Published RPM metadata isn't sorted properly
Ticket moved to GitHub: "pulp/pulp_rpm/2274":https://github.com/pulp/pulp_rpm/issues/2274
RPM metadata should be published in-order, which helps with compression efficency (see associated BZ). createrepo_c does this, but not via the library itself, so Pulp is still publishing unordered metadata.
Note that the metadata is "fine", it works, it's just inefficient to compress.
createrepo_c uses location_href as the sort key.
Problem: Pulp mixes location_href's together from many different repositories, and because they are meaningless, it basically ignores them. So we store useless data in the database.
We should remove the location_href and location_base fields (the latter is entirely unused), and replace them with just a filename, which we can possibly use to reconstruct a location_href if we need to keep it for backwards compatibility. Then we can properly sort by it, and we can use it directly in various places without needing to rewrite the value constantly.
It is not a "real" part of the RPM package metadata, only a value which createrepo_c happens to provide on the objects which we copied over. This probably shouldn't have been done.

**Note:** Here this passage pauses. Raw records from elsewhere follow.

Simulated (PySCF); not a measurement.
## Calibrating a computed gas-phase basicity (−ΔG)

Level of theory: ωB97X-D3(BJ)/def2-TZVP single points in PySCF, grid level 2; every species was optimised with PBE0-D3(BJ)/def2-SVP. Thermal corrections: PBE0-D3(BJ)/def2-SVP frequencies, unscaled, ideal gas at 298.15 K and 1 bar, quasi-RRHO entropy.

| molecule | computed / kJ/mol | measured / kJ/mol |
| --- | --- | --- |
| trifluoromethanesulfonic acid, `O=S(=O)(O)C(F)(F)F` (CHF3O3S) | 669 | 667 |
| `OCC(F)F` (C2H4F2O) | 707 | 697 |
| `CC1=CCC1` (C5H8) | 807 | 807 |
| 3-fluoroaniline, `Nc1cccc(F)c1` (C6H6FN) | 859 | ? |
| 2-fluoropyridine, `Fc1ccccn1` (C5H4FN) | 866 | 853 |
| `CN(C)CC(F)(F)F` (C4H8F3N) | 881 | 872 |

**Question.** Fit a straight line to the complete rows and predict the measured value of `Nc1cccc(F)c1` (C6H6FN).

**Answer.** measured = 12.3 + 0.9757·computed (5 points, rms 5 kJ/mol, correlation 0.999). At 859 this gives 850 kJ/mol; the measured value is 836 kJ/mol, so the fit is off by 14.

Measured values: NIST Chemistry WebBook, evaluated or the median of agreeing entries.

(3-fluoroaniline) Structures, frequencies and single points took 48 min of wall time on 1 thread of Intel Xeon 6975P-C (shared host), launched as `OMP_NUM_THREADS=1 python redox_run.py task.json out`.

We should therefore sort by the filename, which is basically equivalent to sorting by location_href since within a repository all the packages should have the same directory.
Updated by dalley over 2 years ago
This applies to module metadata too - we should probably sort alphabetically like upstream does.
This comes with an upside of making most of the metadata generation deterministic, and making it easier to verify that we've generated the correct metadata.